In this article, we dive deep into the new panel session format introduced at the 2024 SRP Americas Conference.
Titled “Product Lab”, the panel featured contributions from Ed Condon of Structured Insights, Michaelangelo Dooley of NewEdge Wealth and analytics provided by Tim Mortimer of FVC.
Three typical use cases were considered.
The first involves a broker looking to place a mainstream product with a large group of clients. This would normally be a relatively light touch sale but one that needs to be executed in compliance with FINRA’s suitability and best execution rules. The second is a Registered Investment Adviser (RIA) recommending an interesting investment proposition to a sophisticated or High Net Worth client experienced in structured products. The third use case is the increasingly popular channel of a manager overseeing a Separately Managed Account (SMA) or other active managed portfolios.
Since structured products are created from one or more derivative or option components, the product generally requires its maturity defined at the outset
Structuring and product design processes usually start with the fundamentals, such as investment horizon or product maturity, risk level and underlying asset. These three properties form the basis of any asset allocation decision, similar to those for direct equity investments. In the case of equity and other open-ended investments, the investor's investment horizon is key.
Since structured products are created from one or more derivative or option components, the product generally requires its maturity defined at the outset. An investor can simply reinvest the proceeds of a structured product into a follow-on choice if their investment horizon is longer.
Building blocks
The underlying choice is often the next decision in new product design. An underlying is typically selected from a benchmark index, proprietary index or other Quantitative Investment Strategy (QIS). Alternatives include stocks or baskets of stocks and other asset classes.
Underlyings will be chosen for asset allocation reasons, but the choice of underlying also be considered in conjunction with the product payoff. For example, low-volatility underlyings usually work best with capital-protected payoffs. Typical payoff structures include the popular Auto-call, Leveraged Return, Twin Win and Protected Note. The investor’s market expectation may influence both the payoff type and potentially underlying asset.

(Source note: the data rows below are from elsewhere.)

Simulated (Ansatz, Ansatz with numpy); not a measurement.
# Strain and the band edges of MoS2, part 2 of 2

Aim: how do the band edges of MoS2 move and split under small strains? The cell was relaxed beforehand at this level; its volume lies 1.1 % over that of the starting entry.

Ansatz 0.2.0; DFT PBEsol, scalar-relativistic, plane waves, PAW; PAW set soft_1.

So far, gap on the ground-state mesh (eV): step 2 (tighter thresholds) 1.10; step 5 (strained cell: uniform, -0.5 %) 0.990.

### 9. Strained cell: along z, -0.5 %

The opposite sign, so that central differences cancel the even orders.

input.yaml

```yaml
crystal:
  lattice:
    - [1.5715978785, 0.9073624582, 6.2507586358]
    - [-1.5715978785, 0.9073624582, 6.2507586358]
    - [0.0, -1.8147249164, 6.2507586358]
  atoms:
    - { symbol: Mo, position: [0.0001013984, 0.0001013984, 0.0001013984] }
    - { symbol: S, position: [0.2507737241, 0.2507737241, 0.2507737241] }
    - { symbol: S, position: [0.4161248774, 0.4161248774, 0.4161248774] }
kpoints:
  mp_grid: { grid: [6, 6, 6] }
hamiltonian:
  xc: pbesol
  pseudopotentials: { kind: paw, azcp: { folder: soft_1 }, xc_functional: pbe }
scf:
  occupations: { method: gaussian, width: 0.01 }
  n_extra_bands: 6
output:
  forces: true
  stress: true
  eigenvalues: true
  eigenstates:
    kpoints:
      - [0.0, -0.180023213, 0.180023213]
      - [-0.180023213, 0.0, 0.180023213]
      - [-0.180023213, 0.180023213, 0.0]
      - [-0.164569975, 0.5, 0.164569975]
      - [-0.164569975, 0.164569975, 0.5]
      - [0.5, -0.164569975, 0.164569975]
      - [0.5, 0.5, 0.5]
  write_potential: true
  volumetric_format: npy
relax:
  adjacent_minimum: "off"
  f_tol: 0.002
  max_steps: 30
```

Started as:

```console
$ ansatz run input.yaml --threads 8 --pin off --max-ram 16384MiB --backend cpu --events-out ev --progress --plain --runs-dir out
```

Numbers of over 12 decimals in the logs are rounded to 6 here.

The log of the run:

Most structured notes are linked to an investment bank counterparty. While the choice remains important, it no longer dominates as much as it did in the years following the Global Financial Crisis of 2008. Counterparty rating, financial strength, country of domicile, and brand recognisability all need to be taken into account. However, the simplest solution to counterparty risk is generally to achieve adequate diversification.
Six example CUSIPs from the US market are presented below with their product details.
Figure 1: Analysis of six US product choices
Product # | 1 | 2 | 3 | 4 | 5 | 6 |
CUSIP | 13607XNJ2 | 48130V566 | 17291LE84 | 48135PT50 | 61770E380 | 48133XTM8 |
Source: FVC
These CUSIPs have different characteristics but are typical of US structured products. They combine elements of auto-calls, leveraged returns and digital payouts.
Two products are single-point auto-calls (sometimes known as “catapult”), while one is a more conventional snowball auto-call. The barrier levels range between 60% and 80%, although product #6 is capital protected and the barrier only serves to terminate the product. Analytics for each product come from independent analysis. The first assessment was to calculate the standard risk rating, as used in Europe (Priips). Since product #6 is capital protected, it is expected to score low (two out of seven), and the other capital-at-risk products are expected to score a more typical four or five.
Beating cash
Simulations of product payoffs were conducted using the FVC stress test engine, which calculates potential returns under three scenarios: “Bull”, “Bear” and “Neutral”. These are performed using Monte Carlo simulations, with the names indicating the growth rate of the underlying asset (positive, negative and near zero respectively).
Beating cash is an important test for any structured product and the probability of doing so will generally be the highest for the bull scenario, as most structured products perform better when the market rises. Product #1 shows the highest chance of this happening because in a strong growth scenario with multiple auto-call opportunities, a successful outcome is highly likely. This is supported by market experience over the past ten or more years, as shown by backtesting calculations in the bottom row of the table.
The product with the highest probability of loss in a bear scenario is product #5. This product has the joint-highest barrier and direct capital loss below that level, with no early auto-call opportunities to reduce the likelihood of loss.
The product with the highest Average Equivalent Return (AER) is product #3, due to its strong upside leverage. While this average includes negative outcomes, its overall upside potential gives it an advantage over the rest of the product set.
This survey of product selection and analysis considerations demonstrates some of the choices that need to be made when creating and distributing new structured products.